"Anti-Dumping" Should be Called "Save the Fat Cats" at Everyone Else's Expense …

Whenever someone cries foul that they can't compete on a level playing field and are therefore owed an unfair advantage relative to the their global competition, it's usually a sign that they've either underinvested in global sourcing capabilities themselves or have such a bloated cost structure -- or artificially high margins -- that any true free market would put them out of business. Such is the case of Legatt & Platt as well as numerous other companies involved in the metals (finished and semi-finished products, primarily) business according to a recent post on Spend Matters affiliate blog Metal Miner. Unfortunately, however, thanks to the rhetoric from anti-free trade candidates -- or the "fair-trade" candidates, as they call themselves -- protectionist views are on the rise in the US. As these views become more mainstream and as the US turns inward, these complaints will only increase -- and US manufacturers will be at a significant disadvantage relative to their global peers.
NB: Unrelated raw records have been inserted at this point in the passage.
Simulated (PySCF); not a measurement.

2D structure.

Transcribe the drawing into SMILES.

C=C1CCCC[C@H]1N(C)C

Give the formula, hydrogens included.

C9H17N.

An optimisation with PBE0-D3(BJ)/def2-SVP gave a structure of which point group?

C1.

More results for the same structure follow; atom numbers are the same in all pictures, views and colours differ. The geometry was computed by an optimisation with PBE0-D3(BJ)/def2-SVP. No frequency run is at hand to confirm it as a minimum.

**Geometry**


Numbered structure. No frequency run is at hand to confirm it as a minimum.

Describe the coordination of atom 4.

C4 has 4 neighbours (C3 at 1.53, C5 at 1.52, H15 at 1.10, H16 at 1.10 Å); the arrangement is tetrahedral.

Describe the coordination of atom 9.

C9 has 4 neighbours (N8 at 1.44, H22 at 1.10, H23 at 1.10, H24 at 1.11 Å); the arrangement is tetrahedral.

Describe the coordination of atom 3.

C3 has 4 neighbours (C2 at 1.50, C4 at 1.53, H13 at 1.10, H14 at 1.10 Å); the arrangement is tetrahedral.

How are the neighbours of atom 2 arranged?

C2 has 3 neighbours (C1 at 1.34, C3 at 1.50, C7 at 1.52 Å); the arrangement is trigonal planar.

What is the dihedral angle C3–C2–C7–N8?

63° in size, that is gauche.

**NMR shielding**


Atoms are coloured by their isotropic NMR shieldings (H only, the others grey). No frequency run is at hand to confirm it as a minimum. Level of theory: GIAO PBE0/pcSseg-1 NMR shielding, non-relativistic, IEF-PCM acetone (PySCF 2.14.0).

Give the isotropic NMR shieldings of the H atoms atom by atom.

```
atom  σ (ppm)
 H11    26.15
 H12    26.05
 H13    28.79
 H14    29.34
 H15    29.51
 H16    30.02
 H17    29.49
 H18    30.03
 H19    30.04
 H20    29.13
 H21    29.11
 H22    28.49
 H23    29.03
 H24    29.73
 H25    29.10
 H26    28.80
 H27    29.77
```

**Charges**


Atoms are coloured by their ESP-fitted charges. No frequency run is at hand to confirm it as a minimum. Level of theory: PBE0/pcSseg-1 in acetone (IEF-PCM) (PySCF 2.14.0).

Think about the logical extension of the current state of anti-dumping complaints. Perhaps in the non-manufacturing world, maybe we'll one-day see Accenture or Deloitte file anti-dumping claims against Infosys and Tata for taking number crunching and SI work offshore at "below market prices" (even though they're doing it too). It might sound crazy today, but believe me, we're headed in that direction. In my view, the willingness of the courts to hear anti-dumping cases amounts to a new type of potential unknown tariff and supply risk against anyone potentially engaged in global sourcing where domestic alternatives exist. Now that's a scary thought -- and it's one to think about when you go to the polls in November.